Signals don't get lost. At least with the current definition of so
called "reliable" signals, in the POSIX standard. (There was a
previous system of signals in ancient UNIX that was harder to program
with; we still see echos of that today, for example in C standard
there are basic signals, and Windows implements those, but they're
borderline useless; before a signal handler runs, the handler is also
de-registered, so many interesting handlers would have to re-register
it, but signals can't be atomically blocked at the same time and there
is a window of time where the default behaviour applies, which (from
our modern perspective) is clearly insane as there is literally no way
to close that race and avoid some fatal default behaviour). BTW
sigqueue (signals that are queued up without being consolidated, and
carry a user-controlled value with them) are "realtime signals" AKA
"signal queuing", which I guess we'll never be able to use because at
least Apple didn't implement them; the "reliable signals" we use are
the plain kind where signals don't carry any kind of payload and are
collapsed into a single "pending" bit, so that if 2 people do
kill(SIGFOO) around the same time your handler might only run once (if
you registered one and its not blocked), but it will definitely run >
0 times (or be delievered via various other means such as sigwait(),
etc...).

Then there is the question of races as you go into the wait primitive.
I mean in between our reading latch->is_set and entering the kernel,
which we defend against using various techniques which you can read
about at the top of latch.c; the short version is that if that
happens, those system calls will immediately return.

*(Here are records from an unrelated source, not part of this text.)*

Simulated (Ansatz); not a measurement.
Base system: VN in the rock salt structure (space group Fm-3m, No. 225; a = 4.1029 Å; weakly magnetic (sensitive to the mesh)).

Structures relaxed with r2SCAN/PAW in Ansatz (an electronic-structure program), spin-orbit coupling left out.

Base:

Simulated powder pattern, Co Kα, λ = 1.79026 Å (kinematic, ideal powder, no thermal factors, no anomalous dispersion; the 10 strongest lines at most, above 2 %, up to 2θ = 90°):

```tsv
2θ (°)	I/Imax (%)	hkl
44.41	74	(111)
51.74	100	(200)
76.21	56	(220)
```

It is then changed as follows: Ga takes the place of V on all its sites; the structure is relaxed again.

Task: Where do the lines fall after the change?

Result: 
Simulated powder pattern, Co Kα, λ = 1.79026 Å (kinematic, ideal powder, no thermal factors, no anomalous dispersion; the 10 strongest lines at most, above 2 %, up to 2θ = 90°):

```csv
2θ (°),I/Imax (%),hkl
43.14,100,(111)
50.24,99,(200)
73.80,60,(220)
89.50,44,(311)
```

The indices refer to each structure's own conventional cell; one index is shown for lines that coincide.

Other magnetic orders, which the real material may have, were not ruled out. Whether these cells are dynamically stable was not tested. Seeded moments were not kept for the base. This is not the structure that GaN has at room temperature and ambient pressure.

The uncertainty discussed here comes from the comment beginning "There
is a race condition here, ..." in bgwriter.c, referring to the
protocol implemented by StrategyNotifyBgWriter(). I haven't really
looked into it. I *guess* it's probably approximately OK if the
bgwriter misses a wakeup from time to time, because there's another
chance to wake it up as soon as someone needs another buffer, and if
you don't need any more buffers soon your system is probably idle; but
really "needing another buffer" isn't a great proxy for "more buffers
are being made dirty" at all! Someone would need to think about it
and construct a complete argument for why it's OK to go to sleep for
60 seconds, or infinity, with that sloppiness in place.

There's also the walwriter to look into; from memory it was a little
less fuzzy but I haven't looked recently.